Obama's been traveling the country making "non-political" speeches about how this Congress can't accomplish anything, so he has to do whatever he can by executive action alone.  Unfortunately, Congress seems about to push back against the President's characterization by doing something, and the something they're likely to do is pretty awful.

Bill S.968, also known as “The Preventing Real Online Threats to Economic Creativity and Theft of Intellectual Property Act of 2011”, "PROTECT-IP Act" or PIPA, is described by its sponsors (of which it has many on both sides of the aisle) as a jobs bill.  In reality (as with most such laws bearing titles contrived to justify catchy acronyms), its predictable effect is entirely the opposite of what those sponsors claim.  If you were to ask any random group of Americans what technology-based industry offers great potential for job creation over the next decade or two, I guarantee that "the internet" would score much higher than movies, music recording, cable TV or newspaper publishing.  Very possibly, higher than all four of them put together.  But the jobs the bill purports to protect are largely in those four industries, and the technology the bill threatens in defense of those jobs is the World Wide Web itself.

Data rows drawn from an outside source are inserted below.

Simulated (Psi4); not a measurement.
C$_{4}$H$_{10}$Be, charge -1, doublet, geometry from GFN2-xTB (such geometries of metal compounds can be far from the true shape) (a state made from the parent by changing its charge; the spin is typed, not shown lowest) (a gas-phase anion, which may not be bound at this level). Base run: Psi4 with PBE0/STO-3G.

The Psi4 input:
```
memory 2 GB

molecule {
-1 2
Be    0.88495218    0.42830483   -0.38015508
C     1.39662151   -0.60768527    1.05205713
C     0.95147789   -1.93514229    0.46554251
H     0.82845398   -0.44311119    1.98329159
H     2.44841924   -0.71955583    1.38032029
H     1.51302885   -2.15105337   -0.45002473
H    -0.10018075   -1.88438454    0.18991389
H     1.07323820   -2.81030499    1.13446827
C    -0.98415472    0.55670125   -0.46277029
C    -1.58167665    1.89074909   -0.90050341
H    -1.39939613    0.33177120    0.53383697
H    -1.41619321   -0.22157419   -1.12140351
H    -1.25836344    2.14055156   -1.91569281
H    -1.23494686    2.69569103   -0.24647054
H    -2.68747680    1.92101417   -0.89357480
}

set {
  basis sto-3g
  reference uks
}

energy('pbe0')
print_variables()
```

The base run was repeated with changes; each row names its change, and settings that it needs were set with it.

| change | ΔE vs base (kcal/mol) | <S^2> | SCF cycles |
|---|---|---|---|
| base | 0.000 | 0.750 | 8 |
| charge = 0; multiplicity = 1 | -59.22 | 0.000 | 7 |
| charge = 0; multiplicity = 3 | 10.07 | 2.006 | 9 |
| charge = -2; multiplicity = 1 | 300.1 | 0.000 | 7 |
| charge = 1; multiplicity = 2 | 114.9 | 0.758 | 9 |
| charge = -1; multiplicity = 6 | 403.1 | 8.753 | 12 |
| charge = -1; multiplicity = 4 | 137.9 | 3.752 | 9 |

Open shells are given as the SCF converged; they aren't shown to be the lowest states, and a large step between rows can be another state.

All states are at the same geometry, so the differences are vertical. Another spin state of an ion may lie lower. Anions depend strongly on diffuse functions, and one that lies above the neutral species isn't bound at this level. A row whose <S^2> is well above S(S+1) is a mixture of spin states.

In a nutshell, PIPA allows the Justice Department or any individual to obtain a court order declaring websites as likely infringers of intellectual property -- or as enablers and facilitators of infringement of intellectual property -- and requiring search engines, financial transaction processors, even the Domain Name Service (the directory system for the WWW) to not support, not service, not even acknowledge the existence of the offending sites.  In cases where a site owner cannot be located or resides outside the USA, action could be taken against the domain name itself.  And all of this can happen without the supposedly offending site owner having any day in court.  (A far more precise summary is available here.)

I'll admit that if I were an executive of a movie, music recording, cable TV or newspaper publishing company, I'd be looking high and low for any way imaginable to improve my competitive position.  All those industries have been losing customers, and money, and participants for years if not decades.  But crippling the world wide web isn't going to solve their problems -- these are businesses whose basic business models have outlived their usefulness.  If the Web weren't eating their lunch, some other technology probably would be.  They charge too much, they deliver too little (how many really good records or movies came out this year?  when was the last time you scanned through the 250+ channels on your cable system and found something you really wanted to watch?), and they make accessing their product too inconvenient.  What really aggravates the players in these industries is that the infringing websites are whupping them in terms of both price and convenience, so the only above-board way they can compete is in terms of quality.  And quality offerings they simply don't have.

Mike Masnick has an excellent description of how flawed the business logic of this bill is, how easily the measures it prescribes will be defeated by anyone with the tech savvy of the average high school student (even the average 40-year-old), and how damaging the requirements will be to internet companies, creative artists, business start-ups, American consumers, pretty much everyone in an industry not already ossifying.  Two examples:

  • Any website which allows user-generated content could be charged as enabling or facilitating IP infringement.  Indeed, any email provider could be charged with the same thing.
  • The basic techniques (DNS and search engine blocking) prescribed in this bill are the same ones at the heart of the Great Firewall of China.  (As if that's a model we should be emulating!)

But unless voters rise up in arms today or tomorrow, PIPA is very likely to pass the Senate on Tuesday.  It already has 39 co-sponsors (go here and click on "view co-sponsors" to see the list).  And that list of co-sponsors is just an indication of the amount of money and influence at work here.  (If you can't already guess the origin of the money and lobbying muscle, OpenCongress has an excellent write-up).

This sort of Congressional misfeasance is hardly surprising.  Anyone who's been paying attention has seen the same players, for many of the same reasons, defend the interests of 19th-century energy industries over their 21st-century competitors, citizens, and the human race.  This is no worse, probably not even quite as bad.  It's just one more case.  One more bit of evidence that the socio-political system is broken.  One more reminder of how much I'd like to see politicians, like NASCAR drivers, wear patches with the logos of all their major contributors.  I've heard that idea attributed to Jim Hightower in the past, and it certainly sounds like him.  I call it "truth in wardrobe", but clearly I need to find a title which collapses to a catchier acronym.